Slashdot Mirror


Vector Space Search Engines in Perl

cascadefx writes "There is a great article on writing a Vector Space Search Engine in Perl over at the Orielly Network's Perl.com site. Most search engines, such as Google, use a reverse keyword index algorithm. The article, complete with code, proves yet again that there is (definitely) more than one way to do it. Try your hand. Add improvements and you may have a handy search engine for your site or... the next Google-killer."

4 of 20 comments (clear)

  1. no good for large collections of documents by rpeppe · · Score: 4, Insightful
    As far as I can see, this algorithm runs in time proportional to the number of documents, which might be fine for a small number of documents, but would be abysmal in large environments.

    It's a pity the article doesn't make this clearer (instead, it just says "Searches take place in RAM, so there's no disk or database access", which makes it sound as if it would be faster!)

    There's a reason people invented indexing schemes!

    1. Re:no good for large collections of documents by FamousLongAgo · · Score: 4, Insightful

      [disclaimer: I wrote the article]

      Since when is linear scaling abysmal? Keep in mind that for very large collections, you can use clustering or other techniques to reduce the number of comparisons. You essentially layer an indexing step on top of things, so that you only search the most promising vectors.

      Keep in mind also that vector comparisons are very, very, very fast. People have run vector space search engines on collections in the millions without running into performance issues. And the claim that vector search is faster than a database search is true, for as long as you can fit all the document vectors into RAM.

      --

      A customer service representative will be with me shortly.
    2. Re:no good for large collections of documents by t · · Score: 3, Insightful
      Skimming the article, it seems to be quite similar to Self-Organizing Maps or Vector Quantizers. Care to comment?

      Also, I've worked on SOMs previously and there is no way you can hold all the document vectors in RAM. Think google, when you do a search on 3 million documents. The part that really hurts is the number of possible keywords.

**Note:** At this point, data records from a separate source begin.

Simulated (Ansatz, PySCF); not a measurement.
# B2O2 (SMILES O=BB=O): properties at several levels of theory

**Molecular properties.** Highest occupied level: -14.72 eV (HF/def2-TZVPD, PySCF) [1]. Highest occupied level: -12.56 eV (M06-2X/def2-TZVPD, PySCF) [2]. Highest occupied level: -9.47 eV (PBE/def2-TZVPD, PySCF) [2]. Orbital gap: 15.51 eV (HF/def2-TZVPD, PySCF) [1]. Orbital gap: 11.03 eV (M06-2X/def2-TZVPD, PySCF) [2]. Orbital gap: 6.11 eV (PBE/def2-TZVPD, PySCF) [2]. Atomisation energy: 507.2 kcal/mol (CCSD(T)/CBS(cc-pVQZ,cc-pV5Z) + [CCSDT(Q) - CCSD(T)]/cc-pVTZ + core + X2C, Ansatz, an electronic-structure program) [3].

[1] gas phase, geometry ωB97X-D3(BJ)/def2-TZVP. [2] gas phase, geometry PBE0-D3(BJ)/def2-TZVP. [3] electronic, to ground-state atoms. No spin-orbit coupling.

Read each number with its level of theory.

    3. Re:no good for large collections of documents by t · · Score: 2, Insightful
      I hadn't heard of either technique
      Sadly that is often the case. History is riddled with examples of mathematicians duplicating discoveries. That is my motivation for studying these types of techniques, a way to better compare scientific papers, to root out similarities. The history of the wavelet is a good example to discuss. The theory was almost hit upon several times, in slightly different fashions but the researchers involved never knew that others were making similar discoveries.

      As far as SOM stuff, Kohonen is the man.

      There are indeed many things that can be done with SOMs, but to get really good, human-like, results is quite difficult. The problem expands when you need to consider different words for the same thing (e.g., cat/feline), and exclude words that appear identical, but aren't. Then the need to consider context becomes increasingly important (e.g., this article is not about cats). The complexity builds quite quickly.